For the few people that don’t know, delivery-dining is a tech x food concept which utilizes online platforms to allow consumers to order food and beverage from their favorite restaurant, and have a courier deliver their order to their home, office, local park, or pretty much any location within a specified radius. Basically it’s traditional takeaway 2.0 with advanced usability and a city’s worth of restaurant and bars to choose from.
The market leaders in the UK are currently Just Eat, Deliveroo, UberEATS and Hungry House who all partner with independent and chain restaurants up and down the country to distribute their food within the local area via bicycle, motorbike, taxi, food runners etc.
Growth in the delivery-dining scene is incredible; the sector itself is worth around £3.5bn and grew 10 times faster than the eating out sector in 2016 – within this period Deliveroo reported an increase in orders of 650% whilst Just Eat experienced a 46% rise in worldwide sales within the first three months of 2017.
I’ve been talking about the power of convenience a lot recently and I think delivery-dining showcases it perfectly. Something that started off as a ‘trend’ or was seen as ‘a bit fancy’, being able to get Gaucho delivered to your apartment, has now converted to an everyday norm due to its convenience. The platforms are really simple to use and you can order whenever and wherever you like to fit your mealtimes around your schedule – something I talked about a few weeks ago in my Lunchscape blog.
The consumer cost of delivery-dining is interesting as there’s usually no discount, so you’re paying the same amount to eat in your apartment as you would to experience the service and atmosphere of a restaurant – this certainly doesn’t seem to of deterred anyone, with the majority of sales growth happening Monday – Wednesday, suggesting people are taking advantage of convenient delivery options through the week and more sociable dining at weekends.
On the restaurant operators side there are various advantages and disadvantages to delivery-dining, although I believe as we are still in the early stages of the food x tech evolution the disadvantages won’t be around for long. Like with any new concept that emerges there’s always a period of time needed to perfect how it works and best practices.
The main advantage for operators is they are able to extend their dining room capacity without the need for and structural changes or hefty refurbishment costs, they also benefit from the marketing capabilities of the service provider. Just being on a list of restaurants where consumers are constantly searching for meals provides brand awareness and potential sales, whilst taking advantage of the service provider’s marketing database and events helps showcase the brand across a national platform.

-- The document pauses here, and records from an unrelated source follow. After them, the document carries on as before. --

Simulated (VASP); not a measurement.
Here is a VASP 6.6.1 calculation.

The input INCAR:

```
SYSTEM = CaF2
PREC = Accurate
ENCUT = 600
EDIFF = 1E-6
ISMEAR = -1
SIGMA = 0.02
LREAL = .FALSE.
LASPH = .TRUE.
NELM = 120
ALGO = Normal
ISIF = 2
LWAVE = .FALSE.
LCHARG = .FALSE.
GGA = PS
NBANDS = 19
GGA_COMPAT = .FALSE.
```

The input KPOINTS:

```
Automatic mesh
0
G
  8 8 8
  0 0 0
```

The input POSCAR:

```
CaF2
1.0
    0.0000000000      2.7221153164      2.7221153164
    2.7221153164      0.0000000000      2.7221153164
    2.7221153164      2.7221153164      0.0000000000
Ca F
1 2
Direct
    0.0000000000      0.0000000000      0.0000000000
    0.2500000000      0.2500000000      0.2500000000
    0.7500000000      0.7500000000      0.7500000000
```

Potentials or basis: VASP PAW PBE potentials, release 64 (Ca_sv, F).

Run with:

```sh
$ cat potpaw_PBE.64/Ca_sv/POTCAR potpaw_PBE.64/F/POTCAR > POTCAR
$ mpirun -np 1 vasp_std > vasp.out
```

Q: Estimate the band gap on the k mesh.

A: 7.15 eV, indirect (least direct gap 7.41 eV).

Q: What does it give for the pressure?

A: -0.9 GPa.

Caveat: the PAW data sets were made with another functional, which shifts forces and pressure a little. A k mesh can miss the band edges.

There’s a really obvious disadvantage of delivery-dining which is the delivery itself – how do you get restaurant-style hot food to the end user and maintain its quality throughout the journey. The issues are simple; the order is going to get shook up and look mess, hot food in containers sweats reducing quality, and of course hot food goes cold quickly. These are the main reasons why operators either don’t want to sign up or quit delivery-dining because the damage to their brand isn’t worth the extra revenue it provides.
Like I said, these problems wont be around for long. It’s mainly a product design and packaging issue and as the industry advances so will the technologies and procedures surrounding it, in a similar way to how the industry adapted to camera phones and Instagram. As people started taking more pictures of their food and posting them online restaurants soon learnt to design and develop dishes that were ‘Instagramable’ to please guests and take advantage of the marketing opportunity – the same will happen with delivery-dining. One area I’m interested to see develop in the restaurant x delivery space is Fine Dining, so far they haven’t been able to take advantage of any delivery options due to the highbrow concept of full service and dedicated tasting courses etc. but I’m sure it will happen soon enough.
We’ve already seen the online retail and delivery boom, with same day delivery, delivery times allocated within a hour window, concierge taking packages and now temperature controlled facilities for food delivery whilst you’re out and about, so delivery-dining seems like a natural next step. It’s a really exciting sector to follow with endless possibilities; operators are now able to share delivery networks to enhance their consumer service, Amazon’s buyout of Whole Foods in the US is surely one to watch, and with the development of food pods, drones, and driverless cars I’m sure there’ll be another shake up in due course.